Any of these may be fabulously, uniquely beautiful, iconoclastic, inspiring and thought-provoking. A lot of their desirable quality must surely come from the way they command our physical senses. The look, yes of course the look, but the feel, and even the smell must also count? Otherwise, a photograph of the object would be just as satisfactory as the object itself, wouldn’t it? Is there also something about the possession of (or, at least, engagement with) a real, solid object? Otherwise, again, the photo would suffice. And it just doesn’t, does it?

This makes such wonderful objects vulnerable. If they are destroyed or even just damaged, then that’s that. Boof! They’re gone. They cannot simply be replicated, even by the artist themselves, should the original be lost. Their rarity value, therefore, is inbuilt and absolute.

Take a string of words, a rhythm or a melody.

These too can be beautiful, iconoclastic, inspiring and thought-provoking. They may be embedded in a sensually-engaging object (a beautiful book, a show-stopping performance), but it is the arrangement of the beats, notes or words that is the essence of the work. So the rarity thing does not apply here. These arrangements can be easily, perfectly replicated in their thousands, with no diminishment of their inherent value.

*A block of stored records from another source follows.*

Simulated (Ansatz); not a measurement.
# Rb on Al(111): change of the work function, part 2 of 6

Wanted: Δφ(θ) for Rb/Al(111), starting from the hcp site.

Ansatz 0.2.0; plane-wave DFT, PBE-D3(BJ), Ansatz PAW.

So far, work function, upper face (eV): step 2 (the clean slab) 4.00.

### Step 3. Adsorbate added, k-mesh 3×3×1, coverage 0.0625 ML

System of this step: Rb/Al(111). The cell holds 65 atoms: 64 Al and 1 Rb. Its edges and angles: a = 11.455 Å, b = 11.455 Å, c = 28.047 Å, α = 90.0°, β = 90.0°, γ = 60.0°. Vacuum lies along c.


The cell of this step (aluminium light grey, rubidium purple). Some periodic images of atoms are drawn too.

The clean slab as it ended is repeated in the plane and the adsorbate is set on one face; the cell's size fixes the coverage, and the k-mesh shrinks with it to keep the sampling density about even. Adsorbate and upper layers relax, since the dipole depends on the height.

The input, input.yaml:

In the same way, they cannot be destroyed. If a book or a sheet of music is deliberately burnt, another copy yet holds the idea safe. Even if all physical copies are gone, it still doesn’t destroy the idea. The idea is, I suppose, susceptible to being forgotten but even that doesn’t really destroy it. It just makes it impossible to find.

So, on the one hand, there are unique, solid objects – rare, precious and perishable. On the other, there are strings of ideas – easily and cheaply reproduced and disseminated but, effectively, immortal.

Which would you rather?

*with apologies to Jean-Paul Sartre. This is all his fault.